Published 25.4.2018

Finland's oldest national parks turn 80

National parks are over 1,000-hectare protected areas, which are also natural sights open to everyone. Their primary purpose is to ensure the diversity of Finnish nature. National parks are established by law on state-owned lands.

The natural features and landscape in national parks are typical of Finland, but they are also a nationally and internationally valuable part of our nature. They have within them national landscapes and other natural sights.

Two national parks in Lapland celebrate their 80 years in 2018

Finland got its first national parks in 1938. Pallas-Ounastunturi National Park and Pyhätunturi National Park were fell areas in Lapland. They both are a part of a fell chain, and in 2005, both parks were expanded when their nearby fells were joined in the parks. The western national park became Pallas–Yllästunturi National Park and the eastern Pyhä–Luosto National Park.

The vast parks are very popular. Pallas–Yllästunturi National Park is the most popular park in Finland in terms of visitor numbers, it logs over 500,000 visits each year. Pyhä–Luosto NP has approx. 150,000 visitors yearly.

According to user surveys the reasons for visiting the parks are experiencing nature and the scenery. Cross-country skiing and backpacking are the most popular activities, but cycling and snowshoeing are new forms of activities.
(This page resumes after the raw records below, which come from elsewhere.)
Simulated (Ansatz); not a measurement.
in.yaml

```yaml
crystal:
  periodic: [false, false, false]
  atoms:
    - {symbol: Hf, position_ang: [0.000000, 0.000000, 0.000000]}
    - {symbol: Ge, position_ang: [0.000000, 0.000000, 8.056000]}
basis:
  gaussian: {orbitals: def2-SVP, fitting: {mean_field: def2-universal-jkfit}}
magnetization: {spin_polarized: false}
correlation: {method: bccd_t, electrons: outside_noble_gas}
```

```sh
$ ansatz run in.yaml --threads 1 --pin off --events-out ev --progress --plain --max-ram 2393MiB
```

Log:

Sustainable tourism is practiced in the parks

Administering over 40 national parks, Metsähallitus Parks & Wldlife Finland sets the requirements for nature tourism operators using national parks to provide their services. Winter in Lapland is a big draw for tourists, but Parks & Wildlife Finland also paves the way for new nature tourism services in the summer. Opening summer trails to cycling has been a success.